Prince Harry’s Spare (Bantam) has cruised into a third week in the Official UK Top 50 number one spot, selling 37,144 copies. With the memoir already closing in on 600,000 copies sold in total, 2023’s January charts look very different to the previous three years, which were dominated by the newest Pinch of Nom cookbooks. Though volume slid a marginal 0.03% last month against January 2022, value was up 4.8%, with Spare’s £14.15 a.s.p providing a healthy boost.
Though Pinch of Nom: Enjoy (Bluebird) sold fewer than half of its predecessor Comfort Food’s January 2022 volume last month, “New Year, new you” definitely didn’t disappear completely, with Nathan Anthony’s Bored of Lunch: The Healthy Slow Cooker Book (Ebury) selling just under 100,000 copies in four weeks on the shelves. Last week, the Instagram lockdown cook notched up his third week in the runner-up spot, after selling 19,414 copies.
Dr Claire Bailey and Kathryn Bruton’s The Fast 800 Recipe Book (Short) also sold consistently across January, charting fourth in the year-to-date chart, below Pinch of Nom: Enjoy. James Clear’s 2018-published Atomic Habits (Random House), a stalwart in the “New Year, new you” charts since the lockdown years, scored ninth place.
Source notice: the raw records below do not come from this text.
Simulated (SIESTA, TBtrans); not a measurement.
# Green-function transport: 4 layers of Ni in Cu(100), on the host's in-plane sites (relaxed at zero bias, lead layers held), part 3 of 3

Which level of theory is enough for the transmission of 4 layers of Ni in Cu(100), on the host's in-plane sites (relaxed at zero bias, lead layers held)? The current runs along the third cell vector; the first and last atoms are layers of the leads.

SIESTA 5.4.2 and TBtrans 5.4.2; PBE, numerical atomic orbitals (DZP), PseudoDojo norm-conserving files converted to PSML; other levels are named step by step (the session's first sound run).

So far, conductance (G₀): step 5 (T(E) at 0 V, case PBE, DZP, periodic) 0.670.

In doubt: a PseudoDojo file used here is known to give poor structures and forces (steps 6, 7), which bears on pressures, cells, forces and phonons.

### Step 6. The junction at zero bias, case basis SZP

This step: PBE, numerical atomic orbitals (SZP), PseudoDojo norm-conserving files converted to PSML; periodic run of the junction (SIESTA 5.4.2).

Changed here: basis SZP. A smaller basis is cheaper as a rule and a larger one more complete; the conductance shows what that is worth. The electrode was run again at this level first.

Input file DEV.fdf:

But last week, it did seem that New Year’s Day and hastily-made resolutions were far in the rear-view mirror for many book-buyers, with those more innocent times, when no one would have associated Elizabeth Arden eight-hour cream with Prince Harry, long gone. Though self-help titles and healthy cookbooks still filed dutifully into the Hardback Non-fiction chart, Trade Non-fiction sales dipped 9.6% in volume week on week and 8% year on year.
Cathy Glass’ Unwanted (HarperCollins) reigned again in the Paperback Non-fiction number one. The paperback chart counted several “New Year, new you” titles at the top, including the aforementioned The Fast 800 Keto Recipe Book and Atomic Habits, plus Waterstones Non-Fiction Book of the Month Johann Hari’s Stolen Focus (Bloomsbury) and one of the Top 50’s two air-fryer cookbooks (Robinson). The cost-of-living crisis may have informed “New Year, new you” purchases, with energy-saving appliance cookbooks high in the charts. Robert T Kiyosaki’s personal finance guide Rich Dad Poor Dad (Plata) hit the Paperback Non-fiction chart and James Hoffman’s How to Make the Best Coffee at Home (Mitchell Beazley) débuted in 15th in Hardback Non-fiction. We appear to be only an avocado-toast-at-home guide away from Millennials suddenly being able to afford a house.